The nodes are expanded according to the circled numbers. The circled (5) is the first goal node found — this is the shortest presentation that covers all the topics.

Here are two solutions:

For each topic, t, let s(t) be the length of the smallest segment that covers topic t. Let h(<TC, Segs>) = max_t∈TC s(t). That is, we find the topic t for which s(t) is maximum. Yes, it satisfies the monotone restriction as the actual distance between any two nodes is the sum of the length of the topics added between the two nodes (the only nodes that have actual distances that those where there is a path from one to the other). The difference between the h-values of the two nodes must be less than the time of the segments added to solve that goal.

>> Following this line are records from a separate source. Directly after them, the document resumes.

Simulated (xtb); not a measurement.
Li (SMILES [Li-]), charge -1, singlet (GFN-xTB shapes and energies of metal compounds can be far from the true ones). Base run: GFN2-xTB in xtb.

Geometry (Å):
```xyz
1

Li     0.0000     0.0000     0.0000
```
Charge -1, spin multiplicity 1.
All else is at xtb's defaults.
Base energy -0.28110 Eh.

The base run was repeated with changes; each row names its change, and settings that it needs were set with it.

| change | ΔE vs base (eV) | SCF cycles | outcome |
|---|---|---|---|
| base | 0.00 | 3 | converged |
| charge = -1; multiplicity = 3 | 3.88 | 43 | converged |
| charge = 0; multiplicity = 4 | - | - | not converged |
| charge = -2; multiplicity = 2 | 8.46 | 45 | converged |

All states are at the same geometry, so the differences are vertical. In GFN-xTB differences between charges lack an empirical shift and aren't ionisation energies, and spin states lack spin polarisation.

For each segment let the contribution of the segment be the time of the segment divided by the number of topics the segment covers. For each topic, t, let s(t) be the smallest contribution for all of the segments that covers the topic. Let h(<TC, Segs>) = ∑_t∈TC s(t). That is, we sum s(t) for all of the topics t in TC. The intuition is that each topic t requires at least s(t) time. Note that we need to divide by the number of topics the segment covers to make sure that we do not double count the time for segments added that cover multiple topics. Yes it satisfies the monotone restriction (for similar arguments to those above).

Both of these solution require one pass through the segment database to build the s(t) function, but once this is built, the heuristic function can be computed in time proportional to the length of the To_cover list.